After a series of terrible news coming from EV players Polestar and Renault’s Ampere, Lotus is feeling confident and ready to roll with listing its shares on Nasdaq by the end of March. The EV arm of the company is valued at $5.4 billion.
Automotive News Europe reports that the Geely-owned company is merging with “blank check” company L. Catteron Asia Acquisition in the first quarter, according to company head Mike Johnstone.
While its EV arm Lotus Tech was scheduled to be listed at the end of last year, that plan was delayed for “no specific reason,” according to Johnstone, who spoke with Automotive News Europe.
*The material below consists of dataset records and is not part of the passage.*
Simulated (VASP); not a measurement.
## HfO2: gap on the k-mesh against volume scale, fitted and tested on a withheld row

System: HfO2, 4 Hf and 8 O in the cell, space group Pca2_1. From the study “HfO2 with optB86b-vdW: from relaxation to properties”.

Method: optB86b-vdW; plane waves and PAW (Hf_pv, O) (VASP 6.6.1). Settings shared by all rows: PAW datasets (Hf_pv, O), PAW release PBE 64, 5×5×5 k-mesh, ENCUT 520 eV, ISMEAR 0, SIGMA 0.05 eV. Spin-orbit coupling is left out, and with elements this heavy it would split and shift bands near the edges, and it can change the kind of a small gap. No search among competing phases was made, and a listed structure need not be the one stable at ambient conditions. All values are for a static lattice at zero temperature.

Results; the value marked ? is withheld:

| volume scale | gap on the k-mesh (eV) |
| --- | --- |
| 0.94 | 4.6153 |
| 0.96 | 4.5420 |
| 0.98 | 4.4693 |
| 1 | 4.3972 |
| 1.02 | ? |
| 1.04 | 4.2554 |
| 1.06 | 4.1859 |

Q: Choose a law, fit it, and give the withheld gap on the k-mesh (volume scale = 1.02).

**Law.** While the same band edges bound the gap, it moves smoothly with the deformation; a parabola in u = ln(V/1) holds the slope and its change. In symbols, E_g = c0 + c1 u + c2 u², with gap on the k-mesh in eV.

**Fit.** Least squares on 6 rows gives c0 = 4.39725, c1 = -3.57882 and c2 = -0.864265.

“We feel we are in a good place,” he said. “We delivered the volume of cars that we expected to, and we put in place a really pragmatic plan in terms of growth and gross margin.”
The timing of the listing comes right after Volvo stopped funding struggling luxury EV maker Polestar and handed full responsibility for the brand over to Geely, which is based in China. After Polestar was listed in the US in 2022, but it has continually struggled with poor stock performance and has had to rely on funding from Volvo and Geely for funding to stay in the game.
Adding to the grim mood, Volkswagen pushed back an IPO on its PowerCo. battery unit and plans to seek outside investors.
But Lotus says none of that will factor into their decision, with Johnstone saying that the brand’s high-end positioning puts them in a better place to ride out tough EV market conditions, said the report.
Lotus is aiming to reach 76,000 annual volume by 2025, and that’s based on sales of the Eletre SUV, Emeya sedan, and its Emira ICE sports car, at least that’s what the company said back in October. Lotus aims to go all-electric by 2028 once it replaces its Emira with an electric sports car (covered in-depth by Electrek) in 2027.
In 2026, the company also plans to release an electric SUV mysteriously dubbed Type 134 to rival the Porsche Macan. The brand expects to sell around 80,000 units of the Type 134 by 2027, which will be built in Wuhan, China, where Lotus builds its SUVs and sedans, reports Automotive News Europe.
Despite all the bad buzz in the media around electric vehicles at the moment, it won’t last, Johnstone said. The tide has already turned toward electric vehicles, and there is no going back. “You will see an increase in EV adoption driven by consumers and driven by regulators.”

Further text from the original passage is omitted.